Strategy is one of the most loosely used terms in business communication. Every so often I speak to people who want to do ‘strategy’. For the life of me, I fail to grasp what strategy is and what isn’t.
But the recent acquisition of Figma by Adobe could be a starting point for us to delve deeper into what really is strategy.
For those unaware, Figma is a collaborative design tool that has been on business news headlines since the last few weeks after being acquired by Adobe, a rather traditional, and much older design tool.
Like it is mentioned in the tweet, it would be difficult for Adobe to anticipate how impactful Figma was going to be in the future.
But what about the market makes it difficult to anticipate the impact a new business can have on an established one?
Well, there are certain factors that decide how the competition pans out in the industry.
For instance, take the case of the steel business, the suppliers of the product are limited. Competition is largely limited amongst the suppliers, who already have access to the raw materials required to produce steel. Moreover, the suppliers are limited because the raw materials are also in limited supply and the customers they serve are also limited to a certain extent. The industries that directly use steel won’t suddenly increase even if there is a new supplier in the market.
It is thus relatively easy to anticipate, and gatekeep the entry and exit of any new steel business that springs up in a region. The same can’t be said of the snacks industry.
Even though McDonald’s might be the first brand that comes to your mind when you think of a quick snack, McDonald’s cannot quash the competition it has from other burger-producing companies. In fact, as more adults in India warmed up to the idea of a burger, a brand like Jumbo-King, locally available in Mumbai, started selling Vada Pav in neat packages like burgers are usually sold. McDonald’s can’t do much other than intensify their brand campaigns, manipulate pricing strategy and customize tastes to appeal to a larger audience.
The point I wish to emphasise here is that it may not always be possible to anticipate how well a new entrant thrives in an industry, or if new entrants are allowed at all.
This uncertainty makes strategising crucial. Now, strategy for an entirely new business model would mean defining its target market well, building the product or service to cater to an entirely unmet need, and fundamentally creating a new market.

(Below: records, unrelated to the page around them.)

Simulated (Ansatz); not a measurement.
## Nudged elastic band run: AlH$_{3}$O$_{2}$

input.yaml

But when you already have existing players in a market who have a lot more resources than you, how do you strategise to create a kind of differentiation that the incumbents cannot easily copy within their existing business model?
This is where Counter-positioning comes in.
Take the example of Canva.
For the longest time, Adobe Photoshop ruled the field of design. If you were to work in any field involving communications- design, websites, social media, knowing Photoshop was a default. And it was a tool that professionals had to master. There was a huge learning curve associated with how well or poorly one could design.
But Canva was able to fundamentally change the question of "Who designs?"
With pre-made templates for posters, presentations, social media posts and marketing pitch decks, suddenly, design was everyone’s cup of tea.
Now, I understand that graphic designers still advocate for technical software like Photoshop for highly detailed and custom design jobs. But one cannot ignore the transformation Canva brought about by democratising design.
Canva approached the question of design differently. It actively chose to minimize the tools one had to master to create good designs. Contrast it with Adobe Photoshop, that is built around giving designers all the tools they would ever need and more, to create anything from scratch.
Adobe could not integrate Canva as a feature in Photoshop because the very ethos around which both these tools were built is very different.
In the world of strategy, this tactic is called ‘counter-positioning’.
Counter-positioning means that the product offered by a new business cannot easily be copied by an existing competitor with deep pockets because it would either go totally against their existing strategy or would be extremely expensive for them to copy.
In this regard, Canva exploited the fact that Photoshop was a technical software, requiring highly specific skills only known to a few people. Photoshop, regardless of the hold it had on the design industry, couldn’t swiftly move towards competing with Canva, because their product caters to a very different kind of customer within the same market.
To compete with Canva, Adobe had to create a totally new product called Adobe Spark. But by the time it launched, users were already hooked to the ease of using Canva.
Let’s go back to the case of Figma. Is it an example of counter-positioning?
No.
Figma cannot be considered a business that used counter-positioning as a strategy to make its mark. In the case of Figma, collaboration and superior software experience are the defenses they built to compete directly with Adobe.
Figma built a superior product catering to the same audience that used Adobe without the vision to make design accessible to all, like in the case of Canva. It competed with Adobe in the same market but with collaboration as a differentiator.
And Adobe basically sensed that one day Figma could eat its lunch. Hence, the acquisition.
Why is counter-positioning important to understand?
Because you're rarely creating a new market with your product. You're mostly competing in an existing market with well-adopted solutions. Counter-positioning helps you to identify gaps in existing solutions and find out possibilities to innovate, even if the majority feel that there's no space to create something new and existing solutions already solve the problem well.
In fact, think about your own career.
On a personal level, if you are able to make sense of counter-positioning it can help you create a personal moat or improve a skill that not many people around you are adept at. It can help you create leverage that's not easy to copy. And it may help you narrow down your competition from thousands of other candidates to just a few.
Ultimately, your grasp of these rules determines how well you can do ‘strategy’. Counter-positioning is just one of the many rules. In the subsequent editions of the daily, we will look at more rules that are at play in business competition.